Finance talks: Could we cut out work and money?

A friend and I meet once a week to talk finances. It began when we both realized we were reading similar material in books and online and enjoyed talking about it with one another. Since then, the conversations have gone all over the place, although they usually still orbit around finances in a broad sense.

Last time we met, I asked him about his goals with his finances. Specifically, I wanted to know if he was more interested in growing a small (or large) fortune or creating a certain level of cash flow. I wanted to know that, and I wanted to know why.

He told me he wanted to have enough money to have freedom, freedom and security, he said.

“Freedom to do what?” I asked.

And he said, “Whatever I want.”

When he said that, I wondered how much of what he wants he could he do right now. Like if you ask the guy working long hours at the office why he’s so intent on amassing his personal fortune, he might tell you it’s because he wants to have enough money to quit his job. But what would he do if he quit? He wants to just spend his days with his kids and fishing.

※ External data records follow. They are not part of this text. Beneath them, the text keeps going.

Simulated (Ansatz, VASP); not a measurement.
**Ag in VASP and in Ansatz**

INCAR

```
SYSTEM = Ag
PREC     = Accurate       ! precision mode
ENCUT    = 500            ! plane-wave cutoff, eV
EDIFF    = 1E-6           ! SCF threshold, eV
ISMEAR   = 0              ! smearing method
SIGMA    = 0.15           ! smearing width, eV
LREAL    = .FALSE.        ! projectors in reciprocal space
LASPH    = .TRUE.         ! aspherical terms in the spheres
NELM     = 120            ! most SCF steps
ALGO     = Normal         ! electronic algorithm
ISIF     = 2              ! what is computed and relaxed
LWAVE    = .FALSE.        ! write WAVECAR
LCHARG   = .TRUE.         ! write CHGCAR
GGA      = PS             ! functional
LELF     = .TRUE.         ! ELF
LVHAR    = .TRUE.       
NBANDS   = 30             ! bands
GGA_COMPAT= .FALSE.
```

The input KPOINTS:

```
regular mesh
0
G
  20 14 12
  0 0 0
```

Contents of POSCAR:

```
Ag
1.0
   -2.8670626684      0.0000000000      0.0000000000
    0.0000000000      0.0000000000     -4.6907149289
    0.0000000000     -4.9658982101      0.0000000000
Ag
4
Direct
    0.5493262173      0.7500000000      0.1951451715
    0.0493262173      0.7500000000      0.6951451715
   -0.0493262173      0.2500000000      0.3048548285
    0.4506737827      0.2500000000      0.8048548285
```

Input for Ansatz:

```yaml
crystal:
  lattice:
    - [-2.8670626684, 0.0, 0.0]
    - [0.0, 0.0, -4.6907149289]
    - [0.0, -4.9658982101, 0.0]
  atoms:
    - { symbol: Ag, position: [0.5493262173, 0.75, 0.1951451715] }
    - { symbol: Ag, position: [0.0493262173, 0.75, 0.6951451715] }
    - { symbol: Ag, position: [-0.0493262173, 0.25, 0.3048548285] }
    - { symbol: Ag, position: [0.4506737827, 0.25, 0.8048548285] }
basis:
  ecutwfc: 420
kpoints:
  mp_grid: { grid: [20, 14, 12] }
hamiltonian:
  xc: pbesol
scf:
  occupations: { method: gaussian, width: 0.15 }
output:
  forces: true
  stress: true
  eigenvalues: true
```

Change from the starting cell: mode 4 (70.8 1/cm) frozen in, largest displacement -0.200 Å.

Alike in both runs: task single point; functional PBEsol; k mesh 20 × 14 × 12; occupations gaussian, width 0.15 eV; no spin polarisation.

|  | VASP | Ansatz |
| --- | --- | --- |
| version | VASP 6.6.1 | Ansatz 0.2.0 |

I always wonder how much of this we could do now instead of having to build up some kind of nest egg to pull it off. Could we cut out finances altogether? Instead, could we just barter for what we want directly? Or could we trade the time working for time that could move us toward those things we want even faster? Why do we got to use money?

That’s what I’ve been thinking about lately, at least since our last meeting about finances.